With the confirmation of charges hearing for former president Rodrigo Duterte set two weeks from now, his defense team said that it is ready to present its counter-evidence before the International Criminal Court’s (ICC) Pre-Trial Chamber I.
Former president Rodrigo Duterte and his lead counsel Nicholas Kaufman (Screengrab from ICC, ABS-CBN News videos)
In a document dated Sept. 2, lead counsel Nicholas Kaufman said that the defense has been directed by the PTC I to submit a list of evidence that it intends to rely on for the confirmation of charges hearing no later than Sept. 5.
This is pursuant to the Chamber’s “Order on the Conduct of the Confirmation Proceedings1 and Rule 121(6) of the Rules of Procedure and Evidence.”
“A list of evidence has indeed been prepared by the Defence. The items of evidence on this list support arguments challenging various legal aspects of the Document Containing the Charges,” the heavily redacted document read.

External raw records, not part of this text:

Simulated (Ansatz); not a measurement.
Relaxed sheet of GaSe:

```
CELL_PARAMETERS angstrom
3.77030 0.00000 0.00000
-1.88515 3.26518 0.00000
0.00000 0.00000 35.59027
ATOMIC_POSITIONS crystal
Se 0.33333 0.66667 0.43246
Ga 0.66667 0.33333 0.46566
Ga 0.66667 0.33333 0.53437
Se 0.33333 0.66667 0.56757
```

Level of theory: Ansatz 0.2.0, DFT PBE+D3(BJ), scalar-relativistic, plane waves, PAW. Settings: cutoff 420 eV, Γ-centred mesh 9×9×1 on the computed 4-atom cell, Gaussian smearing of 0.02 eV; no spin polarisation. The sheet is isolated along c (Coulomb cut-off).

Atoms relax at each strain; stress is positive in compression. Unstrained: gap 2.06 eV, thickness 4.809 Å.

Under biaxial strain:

Kaufman, however, also reiterated the defense position that pending petitions must first be resolved before the confirmation of charges.
Though he did not cite which petitions, the defense has two requests—the interim release application and the jurisdiction challenge—that have yet to be resolved by the PTC I.
Meanwhile, the ICC prosecutor and Duterte’s defense team also agreed on basic facts pertaining to the former president’s identity and other personal information.
In a filing dated Sept. 1, the prosecution and defense confirmed their agreement on four basic facts: that the former president was born on March 28, 1945 in Maasin, Southern Leyte; that he is a Filipino citizen; that PRRD is a name used to refer to his initials as “President Rodrigo Roa Duterte’; and that a barangay “is the smallest political and administrative unit in the Philippines.”
“The Parties respectfully request that the Chamber consider the four agreed facts listed in paragraph 3 as proven pursuant to rule 69 of the Rules,” the document, signed by Kaufman and ICC Deputy Prosecutor Mame Mandiaye Niang, read.
The submission from both camps was a response to the PTC I’s April 17 dated order to agree on alleged facts pursuant to rule 69 of the Rules of Procedure and Evidence.
Duterte, who has been detained in The Hague, Netherlands since March, will face the confirmation of charges hearing—a critical pre-trial phase that will decide if his crimes against humanity of charges will proceed to actual trial or not.
The former chief executive was arrested on the basis of an ICC warrant of arrest for the alleged state-sponsored killings of thousands of mostly impoverished Filipinos in the name of his administration’s war on drugs campaign.